To: Neocon who wrote (99900)6/3/2003 1:28:13 AM
From: KLP  Read Replies (2) | Respond to of 281500
 
Wolfowitz Highlights Saddam Hussein's Terrorist Links~ 02 June 2003
(Deputy Secretary of Defense May 31 interview, Singapore) (3630)
usinfo.state.gov

Part 1 of 3

The United States went to war with the regime of former Iraqi dictator
Saddam Hussein because of the regime's weapons of mass destruction,
its ties with terrorists, and the way it mistreated the Iraqi people,
according to Deputy Secretary of Defense Paul Wolfowitz.

In a May 31 interview with Cable News Network in Singapore, Wolfowitz
said America's perception of the Iraq regime changed after the
September 11 terrorists' attacks on the United States, and focused on
the possibility that Iraq's weapons of mass destruction could end up
in the hands of terrorists.

"Before September 11 terrorism was viewed as something ugly, but you
lived with it," Wolfowitz said.

Saddam Hussein, too, "was viewed as something ugly," Wolfowitz said,
but also as "something that was for the Iraqi people to take care of."

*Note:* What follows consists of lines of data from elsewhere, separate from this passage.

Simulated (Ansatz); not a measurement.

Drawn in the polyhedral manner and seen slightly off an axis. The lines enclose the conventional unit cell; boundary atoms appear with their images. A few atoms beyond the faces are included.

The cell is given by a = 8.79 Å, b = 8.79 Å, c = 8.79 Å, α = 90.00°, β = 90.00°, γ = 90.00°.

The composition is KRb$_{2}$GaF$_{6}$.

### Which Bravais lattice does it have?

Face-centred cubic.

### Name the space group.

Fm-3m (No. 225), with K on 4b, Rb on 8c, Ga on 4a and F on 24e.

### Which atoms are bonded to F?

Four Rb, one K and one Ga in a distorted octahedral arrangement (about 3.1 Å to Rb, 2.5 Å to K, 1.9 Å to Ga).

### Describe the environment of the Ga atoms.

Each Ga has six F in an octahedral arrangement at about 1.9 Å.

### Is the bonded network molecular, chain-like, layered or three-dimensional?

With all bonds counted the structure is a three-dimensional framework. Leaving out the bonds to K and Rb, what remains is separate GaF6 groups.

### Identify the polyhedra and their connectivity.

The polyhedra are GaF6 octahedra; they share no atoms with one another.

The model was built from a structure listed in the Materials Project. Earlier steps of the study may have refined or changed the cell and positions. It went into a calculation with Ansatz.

After September 11, 2001, "terrorism looked different," to the United
States and the American people, Wolfowitz said.

"Saddam Hussein, who played with terrorists, and had weapons of mass
destruction, looked much more threatening to United States than just
to his own people," he continued.

Turning to the terrorist threat in the Southeast Asia region,
Wolfowitz said the terrorists' bombing in Bali in 2002 that killed
nearly 200 people "brought home just how bad it is" in the region.

"The fact is it doesn't take more than a few hundred people of that
kind, in a country of 200 million to create a serious problem,"
Wolfowitz said.

"But I'm very impressed by the professionalism with which the
Indonesian police has gone after the Bali bombers," he continued.

"We are not going to eliminate terrorists overnight or with one magic
bullet but I do believe that (in) the last year (there) has been much
more a series of defeats for them with minor tactical successes here
and there," Wolfowitz said.

Following is the transcript of the May 31 Wolfowitz interview with
Cable News Network in Singapore:

(begin transcript)

NEWS TRANSCRIPT
from the United States Department of Defense

DoD News Briefing
Deputy Secretary of Defense Wolfowitz
Saturday, May 31, 2003

Q: There is a report in Vanity Fair today that just quoted you as
saying that the weapons of mass destruction in Iraq was just a
bureaucratic reason. Can you respond to that?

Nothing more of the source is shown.